President of embattled Bombardier rail division unfazed by slew of challenges
The threat of lost streetcar contracts, a bribery investigation and the tie-up of two super-sized European rivals haven't derailed Bombardier's plans to become a stronger, more profitable global competitor
MONTREAL—None of the challenges facing Bombardier’s railway business, be it the threat of lost streetcar contracts, a bribery investigation and a super-sized European rival, will derail its plans to become a stronger, more profitable global competitor, division president Laurent Troger said.
“I am pretty convinced that we have all the assets in our hands to remain a leading edge company in this industry,” he told The Canadian Press in an wide-ranging Oct. 19 interview from Ottawa.
Troger was in the nation’s capital to meet with federal officials, including Transport Minister Marc Garneau.
Earlier this week, he spoke with some Toronto Transit Commission board members amid a lawsuit and threats that the city’s transit authority and Ontario’s transportation agency Metrolinx will shift to other suppliers for future orders because of delays in delivering streetcars and a light rail transit vehicle prototype.
Troger insisted the company will deliver the entire order of 204 streetcars by the original contract deadline of 2019 and will also meet the delivery deadline for Metrolinx LRT vehicles. Still, Metrolinx new CEO Phil Verster said he’s still waiting for an update on a recovery plan.
Troger seemed equally unfazed by legal challenges related to a bribery investigation into shell companies used as part of a US$340-million contract to sell railway equipment in Azerbaijan.
Troger said he doesn’t expect Bombardier will face criminal charges after a Swedish employee was acquitted on charges of aggravated bribery.
“The verdict has been given and for us it’s over,” he said, despite the prosecutor’s consideration of an appeal.
He added that he doesn’t think a World Bank audit will result in the company being banned from the agency’s development contracts.

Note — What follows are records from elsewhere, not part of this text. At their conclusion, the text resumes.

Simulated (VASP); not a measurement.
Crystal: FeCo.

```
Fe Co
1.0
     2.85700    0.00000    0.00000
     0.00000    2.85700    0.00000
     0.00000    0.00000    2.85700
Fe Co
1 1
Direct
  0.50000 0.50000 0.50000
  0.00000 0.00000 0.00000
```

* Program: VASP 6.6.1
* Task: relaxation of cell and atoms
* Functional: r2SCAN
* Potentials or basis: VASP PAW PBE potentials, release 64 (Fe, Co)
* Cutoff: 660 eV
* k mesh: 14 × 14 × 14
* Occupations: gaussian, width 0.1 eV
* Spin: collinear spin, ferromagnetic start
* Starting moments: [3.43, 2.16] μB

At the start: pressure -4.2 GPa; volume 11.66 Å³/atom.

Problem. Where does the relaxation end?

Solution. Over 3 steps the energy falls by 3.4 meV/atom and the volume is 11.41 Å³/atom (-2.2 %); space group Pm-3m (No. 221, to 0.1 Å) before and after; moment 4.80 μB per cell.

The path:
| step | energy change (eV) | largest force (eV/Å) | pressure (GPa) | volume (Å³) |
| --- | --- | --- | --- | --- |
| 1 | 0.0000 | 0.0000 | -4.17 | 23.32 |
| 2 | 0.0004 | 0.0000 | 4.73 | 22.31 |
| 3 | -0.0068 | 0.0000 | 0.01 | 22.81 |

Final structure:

Troger and several senior officials were caught in wiretaps talking about the media storm swirling around Bombardier’s actions that incited criticism of the company’s business culture.
He declined to comment on the recordings or say if he has been interviewed by police. But he defended the company’s actions.
“Bombardier has positioned a very high level of business ethics in the company and I am ensuring that it is happening every day,” he said.
Despite watching its two main European rivals say they plan to join forces, he said the Berlin-based subsidiary feels no pressure to join Siemens-Alstom in forming a European railway champion as suggested by France’s finance minister.
“I’m not today seeing this as a priority for Bombardier,” he said.
Bombardier Transportation has the scale, products and reach to go it alone and strongly compete against both the proposed German-Franco rival and its larger state-owned Chinese competitor, China Railway Construction Corporation Ltd., he said.
Troger said Bombardier will have an opportunity to differentiate itself because the Siemens-Alstom teams will be distracted by a lengthy regulatory process, protracted integration period and political concern about job cuts.
He added that the railway manufacturing industry is not necessarily driven by size, but the ability to deliver value to customers.
When Quebec’s Caisse de depot struck a deal two years ago to buy a 30 per cent stake in Bombardier Transportation for US$1.5 billion, the partners were keen to participate in the railway sector’s consolidation.
He fully expects Bombardier will continue to partner on projects as it is doing with Siemens in India, Alstom on the Montreal metro contract and China Railway in China.
He said there are enough global projects to go around because growing urbanization and awareness of climate change is propelling cities and regions to adopt green solutions such as mass transit.
Even though Bombardier will be smaller than its European rivals, it still has significant scale and great technology, said analyst Chris Murray of AltaCorp Capital.
“They have a very robust backlog and I expect that backlog is going to continue to grow and an excellent footprint in Europe which happens to be the largest market in the world,” he said in an interview.
However, Murray said the factors driving industry consolidation won’t disappear over the next decade.
“So do we expect that there’ll be some sort of resolution over time? There logically has to be.”